Minneapolis, the city where the “Defund the Police” movement first gained traction, has seen a violent crime spike in the last few years that some see as validating its sometime-nickname of “Murderapolis.”
On a summer morning last year, Marnette Gordin was doing her household’s laundry when her 36 year-old son called her. He had been out on an errand, and often stopped by a local gas station for soda, so she assumed that he was calling her from that gas station to ask her if there was anything she wanted.
What she heard, though, was altogether different. She answered her phone to hear her son Telly Blair’s pained voice declaring that he had been shot and begging her to call the cops.
Marnette grabbed her 12 year-old granddaughter and her other son and hot-footed it to the gas station on the city’s North Side, one of the quarters that has long been a focal point of violent crime in the Minneapolis.
The family found Telly’s 1986 blue Chevy Caprice next to a gas pump. Telly himself was slumped in his car, bleeding from multiple gunshot wounds to his torso. A 17 year-old assailant, wearing an orange hoodie, had unloaded nine guns from a pistol into the Caprice before absconding.
The paramedics had not yet arrived, but an off-duty nurse who’d been in the gas station at the time of the shooting had tried to stop the bleeding, but to no avail. Telly Blair died from his wounds in front of his family.

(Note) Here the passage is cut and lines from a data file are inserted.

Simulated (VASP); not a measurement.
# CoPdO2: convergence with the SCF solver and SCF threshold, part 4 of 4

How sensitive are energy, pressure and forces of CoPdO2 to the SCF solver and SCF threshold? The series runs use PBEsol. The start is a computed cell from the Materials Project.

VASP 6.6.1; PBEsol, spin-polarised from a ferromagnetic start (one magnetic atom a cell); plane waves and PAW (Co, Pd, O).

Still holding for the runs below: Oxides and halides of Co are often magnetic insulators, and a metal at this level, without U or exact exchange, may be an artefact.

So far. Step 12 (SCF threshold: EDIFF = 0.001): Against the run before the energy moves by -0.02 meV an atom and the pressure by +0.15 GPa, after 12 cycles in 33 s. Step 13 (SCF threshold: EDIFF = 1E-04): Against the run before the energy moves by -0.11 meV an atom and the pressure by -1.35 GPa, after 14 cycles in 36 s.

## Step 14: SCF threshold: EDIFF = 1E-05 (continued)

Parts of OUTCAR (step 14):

According to the city’s crime data, Blair was one of 93 murder victims in Minneapolis last year. That brings 2023’s total very close to the all-time high in 1995, when the city earned its nickname “Murderapolis.” Neighboring St. Paul saw an all-time high of 38 murders last year.
The death of George Floyd at police hands in 2020 helped spark the “Defund the Police” movement, but crime levels in the Twin Cities have now decisively defeated that initiative—the residents want order, it seems, not sloganeering.